Politics

Ukraine – A Comment

Normally, I don’t do political posts or throw my opinion on you, my dear readers. I prefer documentation rather then comments as the article of choice.

But as it is – the situation in the Ukraine makes me so uneasy, so anxious that I had to write down my thoughts. For clarification why: I am half Russian and my family lives in the border area of Eastern Ukraine and Russia. Most of them live on the Russian side in the oblast Belgorod, one uncle and aunt on the Ukrainian side in Charkiv.

But I am neither pro-Russian nor pro-Ukrainian. The situation is so f…ing complicated and it is so hard to get real, valuable information.

News from Russia or from Ukraine cannot be taken into consideration, they now are simply propaganda. But the news coverage here in Germany is also not satisfying, because it is mostly one-sided pro-Ukrainian.

How did I come to this conclusion? Because some facts – important facts – are completely ignored. Maybe they were shown, but they did not got the attention they should have. Examples? A part of the interim government of the Ukraine is held by nationalists. The party „Svoboda“, which means „Freedom“ (this name was inspired by Jörg Haider‘s FPÖ from Austria) is ranked as right wing – everybody knows its members are nationalists, fascists, and anti-semits. Until 2004 they even used a modified Wolfsangel rune, under the Nazis used by the SS, as their logo. Their head, Oleh Tyahnybok, is conviced that Ukraine was controlled by a Russian-Jewish Mafia and the party idolises Roman Shukhevych, the head of the Wehrmacht legion „Nachtigall“ that supported the Nazi-regime during WW II.

Their program lets a chill running down my spine: Marking the „ethnical affiliation“ in the passport, „anti-Ukrainian activities“ as an element of crime, all enterprises shall be socialised, only products made in the Ukraine shall be sold and „sexual perversion“ shall be prohibited.

This party has also has proven connections to German nationalists and their party NPD.

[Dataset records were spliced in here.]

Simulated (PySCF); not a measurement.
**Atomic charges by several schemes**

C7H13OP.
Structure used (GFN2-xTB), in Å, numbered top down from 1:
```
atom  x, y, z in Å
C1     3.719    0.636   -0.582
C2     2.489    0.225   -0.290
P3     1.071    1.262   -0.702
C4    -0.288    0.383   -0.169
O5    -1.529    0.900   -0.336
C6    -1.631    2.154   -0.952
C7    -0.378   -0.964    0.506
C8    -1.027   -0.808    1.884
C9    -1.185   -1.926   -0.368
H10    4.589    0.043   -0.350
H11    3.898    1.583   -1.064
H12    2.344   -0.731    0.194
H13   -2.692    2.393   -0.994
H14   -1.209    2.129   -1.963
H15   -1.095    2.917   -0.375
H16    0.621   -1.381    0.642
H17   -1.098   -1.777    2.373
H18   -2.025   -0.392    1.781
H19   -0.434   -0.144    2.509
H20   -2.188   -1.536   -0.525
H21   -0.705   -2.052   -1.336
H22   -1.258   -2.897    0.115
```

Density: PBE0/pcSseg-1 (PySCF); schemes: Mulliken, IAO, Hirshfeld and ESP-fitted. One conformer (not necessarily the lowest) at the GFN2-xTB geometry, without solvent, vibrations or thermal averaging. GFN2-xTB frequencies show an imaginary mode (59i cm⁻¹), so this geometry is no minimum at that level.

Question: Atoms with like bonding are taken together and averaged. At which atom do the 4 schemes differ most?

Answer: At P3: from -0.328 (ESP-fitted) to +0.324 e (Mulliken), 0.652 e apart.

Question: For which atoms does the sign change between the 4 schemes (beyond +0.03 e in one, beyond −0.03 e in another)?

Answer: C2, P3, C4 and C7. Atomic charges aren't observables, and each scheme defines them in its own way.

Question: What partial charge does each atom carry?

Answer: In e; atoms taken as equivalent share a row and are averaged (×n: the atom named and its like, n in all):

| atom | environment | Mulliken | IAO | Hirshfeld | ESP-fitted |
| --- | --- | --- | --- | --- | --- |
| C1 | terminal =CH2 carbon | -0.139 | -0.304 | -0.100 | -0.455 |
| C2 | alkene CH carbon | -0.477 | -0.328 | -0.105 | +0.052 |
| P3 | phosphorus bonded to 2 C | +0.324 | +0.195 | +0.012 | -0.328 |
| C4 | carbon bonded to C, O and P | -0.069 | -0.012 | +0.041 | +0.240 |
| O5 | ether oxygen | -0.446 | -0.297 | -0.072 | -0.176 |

And now this party rules the Ukraine as a part of the interim government. The result is for example the attack from the 18th March on the head of the public broadcast station Natsionalna Telekompanija Ukraїny, Oleksandr Panteleymonov, by Ihor Miroshnychenko, Deputy Head of the Parliament’s Committee on Freedom of Speech and Information and Member of the Parliament. He came with some comrades, threatened and accused Oleksandr Panteleymonov of broadcasting „Russian propaganda“ (he decided to broadcast the ceremony of Crimea ascension to the Russian Federation in the Kremlin) started to beat him and forced him to sign his withdrawal. Everything was filmed.

Next underrated fact: As soon as the interim government had taken over, they wanted to dispose Russian as an official language, a rude act of discrimination against the mostly Russian inhabitants of the eastern Ukraine. This was not executed in the end, but nonetheless it shows the great influence of Svoboda.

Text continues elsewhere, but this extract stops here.